Information Disclosure in Axum with Mutual Tls

Information disclosure in Axum when using Mutual TLS (mTLS) typically arises from misconfiguration or incomplete verification practices rather than a flaw in Axum itself. When mTLS is enabled, both the client and the server present certificates during the TLS handshake. If the server does not properly validate the client certificate, it may inadvertently accept unauthenticated or spoofed connections, leading to exposure of sensitive data intended for authorized clients only.
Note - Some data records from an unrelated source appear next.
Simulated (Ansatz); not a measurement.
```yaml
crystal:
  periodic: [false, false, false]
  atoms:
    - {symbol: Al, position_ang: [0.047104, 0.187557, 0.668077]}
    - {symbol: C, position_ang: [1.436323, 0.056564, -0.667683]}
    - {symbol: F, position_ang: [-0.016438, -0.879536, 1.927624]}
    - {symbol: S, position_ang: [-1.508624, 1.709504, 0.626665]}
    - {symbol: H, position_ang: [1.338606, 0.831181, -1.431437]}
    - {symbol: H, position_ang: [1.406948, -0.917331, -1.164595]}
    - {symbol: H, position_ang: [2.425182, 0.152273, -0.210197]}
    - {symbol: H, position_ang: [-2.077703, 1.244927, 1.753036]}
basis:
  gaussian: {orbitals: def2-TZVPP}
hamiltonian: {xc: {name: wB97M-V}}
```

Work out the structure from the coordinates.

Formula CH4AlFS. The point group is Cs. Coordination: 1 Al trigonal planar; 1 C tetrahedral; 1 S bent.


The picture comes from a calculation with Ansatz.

In Axum, routing and handler logic are designed to be explicit about authorization, but developers might rely solely on the presence of a client certificate without validating its contents. For example, a handler might assume that because a certificate was presented, the associated identity meets authorization requirements. This assumption can lead to Information Disclosure when sensitive route parameters or query data are returned to a client whose certificate attributes (such as distinguished name or SAN) should restrict access.

Another specific scenario involves logging or error responses that include data derived from request inputs or paths. If an Axum application logs the full request path, including user identifiers, and these logs are accessible to unauthorized parties, the combination of mTLS and verbose logging can amplify the impact of information disclosure. Additionally, if the server does not enforce strict hostname verification and an attacker terminates TLS with a valid but unrelated certificate, the application might process requests and return data that should remain confidential to the intended peer.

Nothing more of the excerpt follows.